Eighty-two professors of law, political science and other fields have signed an open letter to Prime Minister Harper to oppose the retroactive changes to the Long Gun Registry Act.

As the Canadian Press reported in May, at that time the Harper government "moved to retroactively rewrite Canada's access to information law in order to prevent possible criminal charges against the RCMP."

The change was buried in a 167-page omnibus budget bill. It excluded all records from the now-defunct long-gun registry, along with any "request, complaint, investigation, application, judicial review, appeal or other proceeding under the Access to Information Act or the Privacy Act" that was related to those records.

As the Canadian Press article observed: "The unprecedented, retroactive changes — access to information experts liken them to erasing the national memory — are even more odd because they are backdated to the day the Conservatives introduced legislation to kill the gun registry, not to when the bill received royal assent.

The date effectively alters history to make an old government bill come into force months before it was actually passed by Parliament."

The full text of the open letter follows.

OPEN LETTER TO PRIME MINISTER HARPER

We, the undersigned academics, write to express our concern about the violation of the rule of law by your government through retroactive amendments to the Elimination of the Long Gun Registry Act (ELRA). We would like to stress that this particular piece of legislation is merely one example of your government’s violation of this vital constitutional principle.

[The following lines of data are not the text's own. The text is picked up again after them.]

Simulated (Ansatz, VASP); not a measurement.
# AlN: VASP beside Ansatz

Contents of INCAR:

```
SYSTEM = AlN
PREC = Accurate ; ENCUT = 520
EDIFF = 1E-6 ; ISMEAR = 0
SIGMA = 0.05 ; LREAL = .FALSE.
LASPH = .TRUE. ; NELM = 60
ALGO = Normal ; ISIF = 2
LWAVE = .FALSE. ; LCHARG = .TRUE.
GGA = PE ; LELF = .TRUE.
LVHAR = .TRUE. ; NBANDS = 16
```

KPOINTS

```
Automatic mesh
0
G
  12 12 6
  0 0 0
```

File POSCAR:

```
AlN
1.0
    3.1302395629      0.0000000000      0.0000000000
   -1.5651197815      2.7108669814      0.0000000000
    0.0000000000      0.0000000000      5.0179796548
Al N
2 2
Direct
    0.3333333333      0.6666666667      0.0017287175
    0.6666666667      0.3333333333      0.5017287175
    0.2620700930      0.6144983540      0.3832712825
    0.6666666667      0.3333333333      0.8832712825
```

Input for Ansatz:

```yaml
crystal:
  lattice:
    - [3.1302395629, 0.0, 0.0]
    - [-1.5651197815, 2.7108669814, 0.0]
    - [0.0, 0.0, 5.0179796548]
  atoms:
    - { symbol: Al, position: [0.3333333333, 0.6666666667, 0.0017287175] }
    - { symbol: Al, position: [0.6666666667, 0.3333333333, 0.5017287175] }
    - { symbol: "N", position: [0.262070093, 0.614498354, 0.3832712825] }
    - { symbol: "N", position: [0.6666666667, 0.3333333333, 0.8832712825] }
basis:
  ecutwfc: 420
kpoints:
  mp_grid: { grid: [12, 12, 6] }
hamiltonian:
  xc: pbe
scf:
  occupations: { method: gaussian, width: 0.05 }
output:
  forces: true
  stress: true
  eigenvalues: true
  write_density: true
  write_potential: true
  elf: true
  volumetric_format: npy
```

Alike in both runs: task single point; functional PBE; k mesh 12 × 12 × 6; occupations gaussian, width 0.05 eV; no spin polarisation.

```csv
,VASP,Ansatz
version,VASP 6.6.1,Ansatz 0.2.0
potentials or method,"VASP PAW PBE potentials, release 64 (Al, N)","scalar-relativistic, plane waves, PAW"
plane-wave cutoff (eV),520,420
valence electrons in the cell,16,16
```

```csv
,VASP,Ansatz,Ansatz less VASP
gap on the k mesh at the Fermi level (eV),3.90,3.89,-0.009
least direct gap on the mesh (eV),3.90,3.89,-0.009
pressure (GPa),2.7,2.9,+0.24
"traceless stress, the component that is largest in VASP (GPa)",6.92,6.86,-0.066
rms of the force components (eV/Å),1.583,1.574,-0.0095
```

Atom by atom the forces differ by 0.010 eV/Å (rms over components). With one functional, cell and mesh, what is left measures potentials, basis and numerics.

Amendments to the ELRA inserted in the Omnibus Budget Bill C-59 retroactively exempt the long-gun registry from the Access to Information Act and Privacy Act requests, back to Oct. 25, 2011 which is when the bill to end the registry was introduced. However the ELRA did not receive Royal Assent until April 2012, which is when it became law.

An essential building block of a democracy is the rule of law or constitutionalism. The Constitution states that Canada is founded upon principles that recognize the supremacy of God and the rule of law. The rule of law is so important and fundamental to a robust democracy that it is being exported to some developing countries. Canada, together with other democratic states and multi-lateral institutions including the United Nations, the World Bank and the International Monetary Fund, has poured billions of dollars in foreign aid for promotion of this concept.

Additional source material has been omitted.